2018-04-12 / Front Page

Conservation Commission Delays Gas Station

Plans to Visit Site
By Jocelyn O’Neil

The Middletown Conservation Commission delayed a decision at its April 9 meeting on a petition to build a combination gas station/ convenience store/car wash at the intersection of East Main Road and Aquidneck Avenue that, Chairman Gary Paquette said, “broke the record for the longest case we’ve ever seen.”

The Conservation Commission is a volunteer panel that makes recommendations for development proposals based upon whether or not they see the projects as harmful to the watershed of Middletown. Although a lack of a recommendation from the commission won’t halt a project, it may sway the final decision of whether the Zoning Board of Review does.

The petition, filed by Benzine Development, LLC, requested a special use permit to allow the construction of the business, which is required due to its location within a Limited Business-Traffic Sensitive Zone (LBA) and in Zone 1 of the Watershed Protection District (WPD).

Nick Giacobbi, principal at Benzine Development, submitted the petition to open his third combination gas station/convenience store/ car wash on the island with his brother, Joe.

Currently, the brothers own two Patriot Petroleum locations in Portsmouth. The new location will be at the intersection of Aquidneck Avenue and East Main Road, and it will combine two land parcels that abut each other: 1225 Aquidneck Ave., the current site of the Bay Willows Motel, and 533 East Main Road, a vacant lot. (See “Jumbo Auto Services Under Development,” NTW, March 29, 2018.)

Lyn Small, a senior civil engineer for Northeast Engineers & Consultants, Inc. of Middletown, presented the proposal to the commission on behalf of the Giacobbis.

According to Small, permits required through the Department of Environmental Management (DEM) and the Department of Transportation (DOT) have been obtained, and various environmental precautions have also been implemented to deal with all runoff water.
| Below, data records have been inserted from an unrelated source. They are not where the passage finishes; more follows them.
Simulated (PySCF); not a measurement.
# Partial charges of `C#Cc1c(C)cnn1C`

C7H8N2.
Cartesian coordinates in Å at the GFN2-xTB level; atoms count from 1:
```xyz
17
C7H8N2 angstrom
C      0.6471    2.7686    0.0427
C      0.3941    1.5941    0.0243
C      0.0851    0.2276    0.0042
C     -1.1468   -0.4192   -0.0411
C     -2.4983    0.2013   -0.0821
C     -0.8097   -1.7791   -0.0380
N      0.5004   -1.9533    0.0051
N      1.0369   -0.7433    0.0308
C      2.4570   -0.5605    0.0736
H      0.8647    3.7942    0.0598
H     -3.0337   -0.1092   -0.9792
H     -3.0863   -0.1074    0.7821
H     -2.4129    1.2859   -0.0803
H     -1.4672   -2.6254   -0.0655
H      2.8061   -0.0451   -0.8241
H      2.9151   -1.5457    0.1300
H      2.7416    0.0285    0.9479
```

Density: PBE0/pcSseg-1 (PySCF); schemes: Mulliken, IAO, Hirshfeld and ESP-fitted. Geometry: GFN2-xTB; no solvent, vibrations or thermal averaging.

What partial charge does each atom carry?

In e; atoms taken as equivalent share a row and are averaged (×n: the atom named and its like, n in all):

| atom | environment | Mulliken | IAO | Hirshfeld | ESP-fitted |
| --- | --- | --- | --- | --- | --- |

“We have added multiple, multi-layer filters for water runoff to prevent groundwater contamination and to protect the WPD that borders the back of the location site,” Small said.

Nick Giacobbi, who was present at the meeting, said the car wash will be unlike any on the island because of its “laser, high-pressure washers with no rollers.” He also said that all soap used is made from 100 percent biodegradable materials.

Commission member Howard Hall said he saw two issues within the town’s ordinances that he felt prohibited such an operation from occupying those plots of land. Hall requested that Town Solicitor Chris McNally examine the ordinances more closely and issue an opinion by the next commission meeting on May 14.

The commission made arrangements to accompany the Planning Board on a visit to the site, before the next meeting, after which it would render a recommendation.

The second and shorter case of the night was the petition from West Main Self Storage owner Kenneth Alves, who has proposed building a three-story, 6,000-square-foot addition to the northern side of his self-storage business located at 825 West Main Road. The commission members were deadlocked 2-2, and thus were unable to support a recommendation for the proposed expansion.

The expansion is also located within the Zone 1 WPD, which requires a special use permit. The proposal received application approval from the DEM on March 15.

Attorney Jeremiah Lynch, III, representing Alves, said that “no new pavement, vehicles or traffic” would be created through this project and that the quarterly tests required by the DEM of the facility’s pipes are done weekly to insure unrestricted waterflow and prevent water backup and groundwater contamination.

“We don’t want those problems,” said Alves. “That would be a nightmare situation for us and our tenants.”

But commission member Terri Flynn said any construction would be “pushing the envelope in that area.”

“The proximity to Bailey’s Brook has me really torn on this decision,” she said. “Although I have heard you are a good businessman and have respectable business practices, our one job is to protect the watershed and I just can’t support this.”

According to Matthew Viana, a senior civil engineer at Millstone Engineering in Warwick, the project’s ultimate approval is up to the Zoning Board of Review and is not necessarily contingent on a recommendation from the Conservation Commission.